[Engine-devel] VDSM tasks, the future

Tue Dec 4 15:35:01 UTC 2012

Because I started hinting about how VDSM tasks are going to look going forward I thought it's better I'll just write everything in an email so we can talk about it in context.
This is not set in stone and I'm still debating things myself but it's very close to being done.

- Everything is asynchronous.
  The nature of message based communication is that you can't have synchronous operations.
  This is not really debatable because it's just how TCP\AMQP\<messaging> works.

- Task IDs will be decided by the caller.
  This is how json-rpc works and also makes sense because no the engine can track the task without needing to have a stage where we give it the task ID back.
  IDs are reusable as long as no one else is using them at the time so they can be used for synchronizing operations between clients (making sure a command is
  only executed once on a specific host without locking).

- Tasks are transient
  If VDSM restarts it forgets all the task information.
  There are 2 ways to have persistent tasks:
  1. The task creates an object that you can continue work on in VDSM.
     The new storage does that by the fact that copyImage() returns one the target volume has been created but before the data has been fully copied.
     From that moment on the stat of the copy can be queried from any host using getImageStatus() and the specific copy operation can be queried with getTaskStatus() on the host performing it.
     After VDSM crashes, depending on policy, either VDSM will create a new task to continue the copy or someone else will send a command to continue the operation and that will be a new task.
  2. VDSM tasks just start other operations track-able not through the task interface. For example Gluster.
     gluster.startVolumeRebalance() will return once it has been registered with Gluster.
     glster.getOperationStatuses() will return the state of the operation from any host.
     Each call is a task in itself.

- No task tags.
  They are silly and the caller can mangle whatever in the task ID if he really wants to tag tasks.

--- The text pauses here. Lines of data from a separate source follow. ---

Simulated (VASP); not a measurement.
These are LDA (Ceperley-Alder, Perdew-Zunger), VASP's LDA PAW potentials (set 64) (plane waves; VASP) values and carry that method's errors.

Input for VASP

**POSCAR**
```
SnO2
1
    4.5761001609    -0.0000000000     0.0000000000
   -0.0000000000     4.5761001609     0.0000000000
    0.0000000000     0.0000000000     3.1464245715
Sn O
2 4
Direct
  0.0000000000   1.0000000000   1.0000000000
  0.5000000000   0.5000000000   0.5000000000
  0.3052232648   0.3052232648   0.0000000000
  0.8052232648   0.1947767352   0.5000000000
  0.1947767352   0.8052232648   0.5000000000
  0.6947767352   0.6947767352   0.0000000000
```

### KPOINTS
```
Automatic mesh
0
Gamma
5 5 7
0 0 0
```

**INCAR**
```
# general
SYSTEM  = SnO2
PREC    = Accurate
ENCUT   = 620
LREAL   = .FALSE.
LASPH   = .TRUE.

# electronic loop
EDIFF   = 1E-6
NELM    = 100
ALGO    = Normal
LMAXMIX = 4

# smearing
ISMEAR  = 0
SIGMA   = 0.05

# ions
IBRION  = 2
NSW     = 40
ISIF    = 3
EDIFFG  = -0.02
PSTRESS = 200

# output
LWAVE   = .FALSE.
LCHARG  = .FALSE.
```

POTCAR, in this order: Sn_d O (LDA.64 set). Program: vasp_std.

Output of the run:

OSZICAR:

- No explicit recovery stage.
  VDSM will be crash-only, there should be efforts to make everything crash-safe.
  If that is problematic, in case of networking, VDSM will recover on start without having a task for it.

- No clean Task:
  Tasks can be started by any number of hosts this means that there is no way to own all tasks.
  There could be cases where VDSM starts tasks on it's own and thus they have no owner at all.
  The caller needs to continually track the state of VDSM. We will have brodcasted events to mitigate polling.

- No revert
  Impossible to implement safely.

- No SPM\HSM tasks
  SPM\SDM is no longer necessary for all domain types (only for type).
  What used to be SPM tasks, or tasks that persist and can be restarted on other hosts is talked about in previous bullet points.